To convert the z score to percentile in r, we use the built-in formula: **Pnorm (z-score)**

**Example 1: Convert 1.28 z score to percentile in R**

The Z score of 1.28 corresponds to a percentile of 0.8997274. We interpret this to mean that a z-score of 1.28 is larger than 89.97% of the other values in the given dataset.

**Example 2: Convert 1.0 z score to percentile in R**

The Z score of 1.0 corresponds to a percentile of 0.8413447. We interpret this to mean that a z-score of 1.0 is larger than 84.13% of the other values in the given dataset.

**Example 3: Convert 2.25 z score to percentile in R**

The Z score of 2.25 corresponds to a percentile of 0.9877755. We interpret this to mean that a z-score of 2.25 is larger than 98.78% of the other values in the given dataset.
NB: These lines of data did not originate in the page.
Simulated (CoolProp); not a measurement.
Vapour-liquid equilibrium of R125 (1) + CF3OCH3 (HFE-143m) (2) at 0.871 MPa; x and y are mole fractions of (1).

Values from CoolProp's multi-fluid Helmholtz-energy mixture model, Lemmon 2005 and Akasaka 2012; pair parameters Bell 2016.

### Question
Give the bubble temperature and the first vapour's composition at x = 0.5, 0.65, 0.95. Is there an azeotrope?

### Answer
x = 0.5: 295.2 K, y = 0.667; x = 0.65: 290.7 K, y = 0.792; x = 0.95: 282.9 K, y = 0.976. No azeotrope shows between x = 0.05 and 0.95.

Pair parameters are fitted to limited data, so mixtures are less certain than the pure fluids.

**Percentile to Z score in R**

To convert percentile to Z score, we use the built-in formula: **qnorm (percentile)**

**Example 1: Convert a percentile of 0.10 to a Z-score in R**

A percentile of 0.10 corresponds to a Z-Score of -1.281552. This means that a dataset’s data value at the 10th percentile has a Z-Score of -1.281552, which depicts it as approximately 1.2 standard deviations below the mean.

**Example 2: Convert a percentile of 0.50 to a Z-score in R**

A percentile of 0.50 corresponds to a Z-Score of 0. This means that the data value at the 50^{th} percentile in a dataset has a Z-Score of 0, which depicts it is at the mean.

**Example 3: Convert a percentile of 0.76 to a Z-score in R**

A percentile of 0.76 corresponds to a Z-Score of 0.7063026. This means that a dataset’s data value at the 76th percentile has a Z-Score of 0.7063026, which depicts it as approximately 0.7 standard deviations above the mean.